DAMASCUS – Hundreds of Syrians emerged from prayers on Friday to protest, including in the flashpoint town of Daraa, in the first rallies since President Bashar al-Assad dashed hopes for greater freedoms.
Witnesses in Daraa, a southern town that has been one of the main focal points of rising dissent, said hundreds of faithful gathered after leaving a mosque.
“Death rather than humiliation,” and “National Unity,” they shouted.
Chants were also directed against Assad, whose highly anticipated speech to parliament on Wednesday failed to match the demands of pro-reform protests that erupted more than two weeks ago.
Protests were also being staged for the first time in the mainly Kurdish populated northeast, organisers said.
“Several hundred people marched peacefully in the streets of Qamishli and Amuda after Friday (Muslim) prayers chanting ‘we don’t only want citizenship but freedom as well,'” said Kurdish rights activist Radif Mustafa.
The “Friday of Martyrs” protests were expected across Syria after weekly Muslim prayers for a third week in succession.
President Assad, who is facing domestic pressure unprecedented in his 11-year rule, failed to lift almost 50 years of emergency rule in his first address to the nation since the protests demanding greater freedoms broke out on March 15.
Instead, he said there was a “conspiracy” targeting unity in Syria, blaming the country’s “enemies” for taking advantage of the needs of the people to incite division in the country ruled by emergency law since the Baath party seized power in 1963.
The Syria Revolution 2011, a wildly popular yet anonymous Facebook group that has emerged as a motor of the protests, had called for rallies at all mosques after Friday prayers until their demands for “freedom” are met.
“The real cause, the ultimate cause, is that we have been… beaten in our own streets, silenced, for more than 40 years,” one activist, who preferred to remain anonymous, said ahead before the midday prayers.
“But the most pressing cause, in today’s rallies, is the president’s speech, which dashed all our hopes and expectations,” he told AFP. “We have been hearing the same speech for decades.”
In a video message posted online, Syrian human rights lawyer Haytham Maleh had called on protesters to keep up their pressure until the government bows to their demands.
“I appeal to Syrians to continue to put pressure on the authorities to fulfill the legitimate demands they have,” said Maleh, warning the government would “assume full responsibility for the consequences” of failing to satisfy the protest movement.
The protests so far have been deadly, however, with activists estimating more than 160 people killed in clashes with security forces, mainly in Daraa, a tribal area at the Jordanian border, and the coastal city of Latakia.

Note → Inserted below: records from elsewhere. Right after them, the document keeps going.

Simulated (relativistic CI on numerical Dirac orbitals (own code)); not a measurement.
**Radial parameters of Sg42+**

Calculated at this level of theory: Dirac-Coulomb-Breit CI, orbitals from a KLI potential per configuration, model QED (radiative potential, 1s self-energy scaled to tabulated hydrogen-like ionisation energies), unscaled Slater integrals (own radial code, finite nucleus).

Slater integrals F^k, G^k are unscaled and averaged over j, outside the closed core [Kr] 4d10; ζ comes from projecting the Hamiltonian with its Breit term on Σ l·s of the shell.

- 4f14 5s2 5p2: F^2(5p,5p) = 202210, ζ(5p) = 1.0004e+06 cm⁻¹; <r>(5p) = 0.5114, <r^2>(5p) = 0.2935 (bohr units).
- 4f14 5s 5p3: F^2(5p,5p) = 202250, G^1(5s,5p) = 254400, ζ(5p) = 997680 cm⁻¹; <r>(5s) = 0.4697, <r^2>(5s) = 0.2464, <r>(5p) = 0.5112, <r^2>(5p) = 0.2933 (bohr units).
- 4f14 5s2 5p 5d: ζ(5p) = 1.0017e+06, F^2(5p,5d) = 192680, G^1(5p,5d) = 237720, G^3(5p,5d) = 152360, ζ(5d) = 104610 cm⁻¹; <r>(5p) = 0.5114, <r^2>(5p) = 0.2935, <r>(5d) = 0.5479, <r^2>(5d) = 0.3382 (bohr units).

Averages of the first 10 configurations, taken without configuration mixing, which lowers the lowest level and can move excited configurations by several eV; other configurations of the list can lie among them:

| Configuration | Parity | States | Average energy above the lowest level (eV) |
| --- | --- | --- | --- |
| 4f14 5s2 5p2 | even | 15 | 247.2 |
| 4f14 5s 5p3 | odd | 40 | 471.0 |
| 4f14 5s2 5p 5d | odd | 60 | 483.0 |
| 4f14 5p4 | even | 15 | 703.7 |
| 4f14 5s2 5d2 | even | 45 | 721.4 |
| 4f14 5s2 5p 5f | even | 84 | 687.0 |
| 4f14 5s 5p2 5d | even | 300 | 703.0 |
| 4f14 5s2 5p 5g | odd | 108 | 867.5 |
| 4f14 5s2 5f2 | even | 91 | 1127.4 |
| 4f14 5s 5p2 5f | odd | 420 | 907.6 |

While small protests initially surfaced in the capital Damascus, they were quickly contained by Syria’s notorious security forces.
Reporters have witnessed activists being dragged away from Friday rallies during the past two weeks.
Officials put the death toll at about 30 and have accused Muslim extremists and “armed gangs” of pushing peaceful rallies into violence with the aim of inciting sectarian unrest in Syria, which prides itself on coexistence in a region torn by confessional strife.
In a conciliatory move, the president on Thursday ordered a string of reforms, including a study of new laws on the media and political pluralism and plans to tackle the plight of 300,000 Kurds who have been denied Syrian citizenship for close to half a century.
Assad also announced salary and pension increases for state employees, worth an estimated 800 million dollars for the year 2011.
He has also ordered an immediate investigation into the Daraa and Latakia killings and the formation of a committee to draft new laws on national security and counter-terrorism.
The committee would “pave the way for ending the state of emergency” and should complete its work by April 25.
Assad aide Buthaina Shaaban had told AFP the government intended to lift the state of emergency, which authorises the arrest and interrogation of any individual and restricts gatherings and movement, but she could not say when.
Yet the state’s attempt to reach out to protesters has failed to impress opposition movements and international rights groups, which say the president has missed a golden opportunity.